Poul Anderson does a good job of avoiding glaring inconsistencies in his Time Patrol series. The passage with which I had most difficulties was the following.
"'...if we resolve this and restore the proper course of history, the hiatus will never have happened. As far as Patrollers stationed here are concerned, everything will always have been normal'...
"'But I will have had quite a different experience.'
"'Up until the turning point moment, sometime later this year. Then, if we're lucky, an agent will come and tell you it's all okay. You won't remember anything you did thenceforth, because 'now' you won't do those things. Instead, you'll simply proceed with your life and work as you did before today.'
"'You mean that while I am in the wrong world, I must know that everything I do and see and think will become nothing?'
"'If we succeed. I know the prospect for you isn't quite pleasant, but it's not really like death. We count on your sense of duty.'"
-Poul Anderson, The Shield Of Time (New York, 1991), p. 316.

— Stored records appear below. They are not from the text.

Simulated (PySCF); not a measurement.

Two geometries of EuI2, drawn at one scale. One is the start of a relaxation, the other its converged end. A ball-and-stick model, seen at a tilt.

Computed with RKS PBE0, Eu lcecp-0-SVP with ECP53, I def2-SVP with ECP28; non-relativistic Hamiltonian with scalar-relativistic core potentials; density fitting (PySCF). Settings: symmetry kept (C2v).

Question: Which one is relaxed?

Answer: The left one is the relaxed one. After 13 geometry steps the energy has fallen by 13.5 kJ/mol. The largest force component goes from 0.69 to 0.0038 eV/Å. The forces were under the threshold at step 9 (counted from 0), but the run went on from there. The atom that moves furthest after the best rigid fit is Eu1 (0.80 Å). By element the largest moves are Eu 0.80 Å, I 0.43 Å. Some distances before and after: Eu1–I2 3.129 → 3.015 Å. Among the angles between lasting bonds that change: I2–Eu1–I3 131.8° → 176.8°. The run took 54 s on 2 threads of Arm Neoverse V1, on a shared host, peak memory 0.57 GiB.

What does all this mean? Everard is reassuring Koch who is based in the twelfth century. Later "this year, " 1137, the timeline diverges from the history guarded by the Time Patrol but agents like Everard are trying to rectify the course of events. Other "Patrollers stationed here..." do not know and hopefully will not have to know. Koch "...won't remember anything [he] did henceforth..." Of course not. We do not remember actions in advance! Nevertheless, in the divergent timeline, Koch will perform some actions. I have argued that it is meaningless to state that these actions "'...will become nothing."
We are contemplating at least three timelines:
(i) a timeline without the random space-time-energy fluctuation that changed the course of medieval history;
(ii) a timeline including that fluctuation and its effects but also the Patrol's preparations to counteract it;
(iii) the "restored" timeline in which the fluctuation occurs but its effects are immediately counteracted by the Patrol so that history proceeds as it should.
Koch, in slightly different versions, exists in all three timelines. (ii) does not become nothing but is succeeded, along a second temporal axis, by (iii). Everard's use of the word "...'now'..." in inverted commas is a tacit recognition of this second temporal axis. In timeline (ii), some Patrollers, including Koch, will live for the rest of their lives in what Koch calls "'...the wrong world...'" but they will also hope that Everard and others who have disappeared from that timeline have traveled into (iii).